UBC bioenergy facility acts as Living Lab for climate change leadership

As UBC’s managing director of Energy and Water Services, David Woodson is deeply involved managing how energy on the Vancouver campus is generated, distributed conserved and consumed to help the university hit its aggressive greenhouse gas (GHG) emissions reduction target: a 67 per cent reduction from 2007 levels by 2020.

The Bioenergy Research Demonstration Facility (BRDF), which opened in 2012, is the inspiration behind the university’s energy transformation. A first of its kind project in North America, the system transforms clean wood waste from regional wood product manufacturing and municipal plant trimmings to generate thermal energy for heating campus buildings. The existing plant has already cut the university’s CO2 emissions by around 8,500 tons per year and has contributed a 14 per cent reduction in UBC’s GHG emissions since 2007. It is a major contributor to UBC’s overall GHG emissions reduction of 38 per cent (in 2018).

As a mechanical engineer and a UBC MBA graduate, David understands the benefits of linking research and operations to showcase, refine and create new technologies that benefit the university community and communities beyond:

“The BRDF has been exciting and successful in so many ways!” says David. “It was the first physical manifestation of the university’s Campus as a Living Laboratory philosophy. My team had an operational need to provide heat to the university community and reduce emissions, the Faculty of Applied Sciences had an interest in performing research in related areas. Together, they were able to create a platform where not only operational goals of reduced greenhouse-gas emissions, operational efficiencies and reduce costs were achieved, but researchers were given direct access to lab space within the facility for collaboration on initiatives for mutual benefit.”

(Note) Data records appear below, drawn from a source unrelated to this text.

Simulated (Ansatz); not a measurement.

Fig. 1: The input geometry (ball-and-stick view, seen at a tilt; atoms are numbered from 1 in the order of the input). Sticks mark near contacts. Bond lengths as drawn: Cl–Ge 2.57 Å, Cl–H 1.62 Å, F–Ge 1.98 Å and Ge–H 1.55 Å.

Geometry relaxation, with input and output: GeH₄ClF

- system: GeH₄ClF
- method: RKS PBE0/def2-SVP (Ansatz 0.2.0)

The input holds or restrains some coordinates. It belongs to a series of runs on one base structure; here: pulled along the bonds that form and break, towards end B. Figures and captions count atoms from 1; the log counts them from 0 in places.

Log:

Now, the BDRF is embarking on a $20.4 million expansion, with $7.6 million in funding from the federal government’s low-carbon economy fund. By late fall 2020, the new 12 MW biomass fuelled hot water combustion boiler will generate 70 per cent of the hot water needed in UBC’s district energy system. It will reduce natural-gas use by half, cut CO2 emissions by 14,500 tonnes per year, and save more than $1M in annual operating costs.

“If all goes as projected, the expansion will bring us to a 63% overall GHG reduction,” says David. “So our next question is how do we hit 67%; what are the small projects we can make happen? And then, of course, how do we hit 100%? This is not far-fetched: the new plant will meet all of our energy needs for nine months of every year, so we need to think about ways to address those high-demand winter months.”

The expanded facility will also include the new $4.5M Canada Foundation for Innovation (CFI)-funded Biorefining Research and Innovation Centre. There, researchers will develop and demonstrate the next-generation technologies to convert biomass to clean syngas, hydrogen, renewable natural gas and liquid biofuels, allowing the BDRF to potentially generate electricity as well as heat.

David’s team of subject matter experts in energy and utility systems is part of the Facilities group within the Vice-President Finance & Operations portfolio. Their work has been recognized internationally:

“This year, UBC was recognized on the Times Higher Education University Impact rankings as number one in the world for our climate change efforts. The Government of Canada’s investment in the expansion of UBC’s Bioenergy Research & Demonstration Facility will help UBC maintain our global leadership and move us significantly closer to our goal of zero carbon emissions on the UBC Vancouver campus,” says Peter Smailes, Vice-President, Finance & Operations.

David is very interested in expanding the Campus as a Living Laboratory program and hopes faculty researchers will contact him with ideas:

“A lot of researchers on our campus don’t realize that they can take advantage of the opportunities available when working with the operational side of the university,” adds David. The BDRF project highlights how much could be done when faculty and staff work together on pressing sustainability issues.”